Uganda’s central bank cut its Central Bank Rate (CBR) by 50 basis points to 9.00 percent, saying “a cautious easing of monetary policy is warranted to further boost private sector credit growth and to strengthen the economic growth momentum” given the spare capacity in the economy and the objective of keeping inflation close to the target.
The rate cut is a continuation of the Bank of Uganda’s (BOU) easing campaign that began in April 2016 as it slowly unwinds 600 points of rate hikes in 2015.
It is BOU’s first rate cut this year after cuts totaling 250 basis points in 2017 – most recently in October 2017 – and by 500 points in 2016. Since April 2016 the CBR rate has been lowered by a total of 800 points.
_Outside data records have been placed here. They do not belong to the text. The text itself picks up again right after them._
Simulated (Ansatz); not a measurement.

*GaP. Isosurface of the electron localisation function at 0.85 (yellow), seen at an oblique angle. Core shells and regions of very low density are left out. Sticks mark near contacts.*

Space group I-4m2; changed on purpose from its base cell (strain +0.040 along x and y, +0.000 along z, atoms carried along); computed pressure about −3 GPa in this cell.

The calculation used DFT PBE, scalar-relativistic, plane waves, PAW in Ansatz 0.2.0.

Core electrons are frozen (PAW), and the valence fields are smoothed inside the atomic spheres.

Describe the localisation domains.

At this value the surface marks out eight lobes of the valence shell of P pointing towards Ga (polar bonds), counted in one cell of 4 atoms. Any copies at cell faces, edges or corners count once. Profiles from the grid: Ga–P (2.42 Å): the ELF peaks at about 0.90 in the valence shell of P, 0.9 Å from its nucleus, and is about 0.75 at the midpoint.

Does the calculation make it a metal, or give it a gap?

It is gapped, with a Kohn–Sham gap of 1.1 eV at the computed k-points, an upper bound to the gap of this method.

Uganda’s headline inflation rate declined to 3.0 percent in January from 3.3 percent in December and while the near-term forecast is similar to that from December, the BOU said the 12-month forecast had been lowered by around 1 percentage point, mainly due to lower food prices.
Core inflation eased to 2.6 percent in January from 3.0 percent in December.
By the second half of 2019, headline and core inflation is now seen converging to 5 percent as the economy strengthens though spare capacity will help dampen inflationary pressures. The BOU targets core inflation of 5.0 percent, plus/minus 2 percentage points.
Uganda’s economy is projected to have grown between 5.0 and 6.0 percent in 2017, up from 2.5 percent in 2016, and the BOU forecasts growth in the 2017/18 financial year, which ends June 30, of 5.0-5.5 percent.
This growth forecast is slightly up from BOU’s December forecast of 5.0 percent but similar to its forecast from October 2017 when it also forecast 5.0-5.5 percent.
The BOU noted signs of a revival of private investment activity as reflected by a recovery of foreign direct investment, improved shilling credit extension and an increase in the imports of raw materials and capital goods.
“Over the next five years, economic growth is projected to average 6.3 percent, boosted by public investments, increasing growth in consumption and improved agricultural productivity,” BOU said.
After falling sharply in 2014 and 2015, Uganda’s shilling depreciated further in 2016 and 2017 but at a slower pace.
Today the shilling was trading at 3,632 to the U.S. dollar, largely unchanged from 3,634 at the start of 2018.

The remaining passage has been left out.